Mr. JOHNSON. Other than I know we kept the lunch sack and the Dr. Pepper bottle.
Mr. BELIN. You did keep the lunch sack?
Mr. JOHNSON. Sir?
Mr. BELIN. You did keep the lunch sack?
Mr. JOHNSON. Yes, sir.
Mr. BELIN. Where is it?
Mr. JOHNSON. We turned it into the crime lab.
Mr. BELIN. You mean your police department crime lab?
Mr. JOHNSON. Yes, sir.
Mr. BELIN. Did you ever dust it for prints or not, or do you know?
Mr. JOHNSON. Well, now, the lunch sack itself, sir?
Mr. BELIN. Yes.
Mr. JOHNSON. I don't know whether they did or not. Now that sack we are talking about, it was dusted right there at the scene.
Mr. BELIN. That is the long paper sack you found in the southeast corner? I mean as far as the lunch sack is concerned?
Mr. JOHNSON. No, the lunch sack, I don't know. We turned it in, but I never did hear after that what he did with it. I am pretty sure they did use it for something.
Mr. BELIN. Anything else you can think of that is relevant in any way whatsoever to the investigation of the assassination?
Mr. JOHNSON. No; I don't remember anything else.
Mr. BELIN. Well, we surely want to thank you for your cooperation, Mr. Johnson.
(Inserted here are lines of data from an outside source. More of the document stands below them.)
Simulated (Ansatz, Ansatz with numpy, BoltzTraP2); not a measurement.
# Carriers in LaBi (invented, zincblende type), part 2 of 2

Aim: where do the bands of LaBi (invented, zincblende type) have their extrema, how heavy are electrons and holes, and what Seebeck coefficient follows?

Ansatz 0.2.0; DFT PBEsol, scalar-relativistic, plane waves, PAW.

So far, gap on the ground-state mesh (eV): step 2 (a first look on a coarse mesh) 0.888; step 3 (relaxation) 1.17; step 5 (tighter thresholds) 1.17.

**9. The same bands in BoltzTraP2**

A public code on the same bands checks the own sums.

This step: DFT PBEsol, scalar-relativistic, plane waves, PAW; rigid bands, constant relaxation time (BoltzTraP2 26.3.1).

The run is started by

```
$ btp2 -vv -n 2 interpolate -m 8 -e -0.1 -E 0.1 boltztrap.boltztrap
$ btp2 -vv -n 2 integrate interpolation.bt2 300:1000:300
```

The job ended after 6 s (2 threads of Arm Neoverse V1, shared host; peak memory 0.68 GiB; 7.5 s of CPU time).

You have the right, if you desire, to read the transcription of your testimony here and then sign the deposition, or you can waive the signing and have the court reporter send it to us directly in Washington. Do you care to read it, or do you want to waive the signing of it?
Mr. JOHNSON. I'd better read it.
Mr. BELIN. All right, you will be contacted when it is ready.